Jonah | Jonah Complains
God’s love for all people is so great it may confuse us, or even anger us.
Jonah 4:1-11 But to Jonah this seemed very wrong, and he became angry. 2 He prayed to the Lord, “Isn’t this what I said, Lord, when I was still at home? That is what I tried to forestall by fleeing to Tarshish. I knew that you are a gracious and compassionate God, slow to anger and abounding in love, a God who relents from sending calamity. 3 Now, Lord, take away my life, for it is better for me to die than to live.”
4 But the Lord replied, “Is it right for you to be angry?”
5 Jonah had gone out and sat down at a place east of the city. There he made himself a shelter, sat in its shade and waited to see what would happen to the city. 6 Then the Lord God provided a leafy plant[a] and made it grow up over Jonah to give shade for his head to ease his discomfort, and Jonah was very happy about the plant. 7 But at dawn the next day God provided a worm, which chewed the plant so that it withered. 8 When the sun rose, God provided a scorching east wind, and the sun blazed on Jonah’s head so that he grew faint. He wanted to die, and said, “It would be better for me to die than to live.”
9 But God said to Jonah, “Is it right for you to be angry about the plant?”
“It is,” he said. “And I’m so angry I wish I were dead.”
10 But the Lord said, “You have been concerned about this plant, though you did not tend it or make it grow. It sprang up overnight and died overnight. 11 And should I not have concern for the great city of Nineveh, in which there are more than a hundred and twenty thousand people who cannot tell their right hand from their left—and also many animals?”
Jonah 2:1-2 “In my distress I called to the Lord, and he answered me. From deep in the realm of the dead I called for help, and you listened to my cry.”
At bed time, ask your kids, “Why is it so difficult to show love to people who are our enemies? Why do you think it’s easy to believe we are better than other people?”
Ask your kids if there’s anyone in their life that has hurt them that they feel like God might want them to forgive. If you’ve had any recent moments that you might need to apologize for, this might be a good time to even ask your kids for forgiveness.

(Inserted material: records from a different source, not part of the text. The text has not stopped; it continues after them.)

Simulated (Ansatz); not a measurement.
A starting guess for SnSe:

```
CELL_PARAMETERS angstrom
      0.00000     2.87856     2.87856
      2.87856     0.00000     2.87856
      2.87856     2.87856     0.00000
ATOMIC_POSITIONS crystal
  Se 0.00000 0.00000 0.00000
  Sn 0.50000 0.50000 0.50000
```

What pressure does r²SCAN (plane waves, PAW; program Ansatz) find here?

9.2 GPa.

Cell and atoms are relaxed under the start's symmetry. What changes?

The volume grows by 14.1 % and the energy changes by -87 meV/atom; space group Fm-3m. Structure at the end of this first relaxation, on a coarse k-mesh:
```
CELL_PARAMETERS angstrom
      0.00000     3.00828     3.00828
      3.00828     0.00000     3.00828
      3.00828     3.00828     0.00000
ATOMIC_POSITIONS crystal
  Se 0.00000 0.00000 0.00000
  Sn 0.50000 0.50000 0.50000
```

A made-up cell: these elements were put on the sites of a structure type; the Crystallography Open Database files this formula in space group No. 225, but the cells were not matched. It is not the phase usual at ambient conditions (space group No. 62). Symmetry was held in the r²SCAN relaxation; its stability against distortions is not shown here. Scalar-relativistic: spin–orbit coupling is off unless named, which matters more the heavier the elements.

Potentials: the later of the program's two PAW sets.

At dinner read Jonah 4:1-11. Open up your phone and all the various emojis – ask your kids to pick which one they think most described the way Jonah felt in this chapter.
Ask your kids to tell you about their biggest rival – maybe it’s another school, another student, or maybe the sports team they hate. Ask your kids if they think it’s good news or bad news that when God loves people – he loves even our biggest rivals.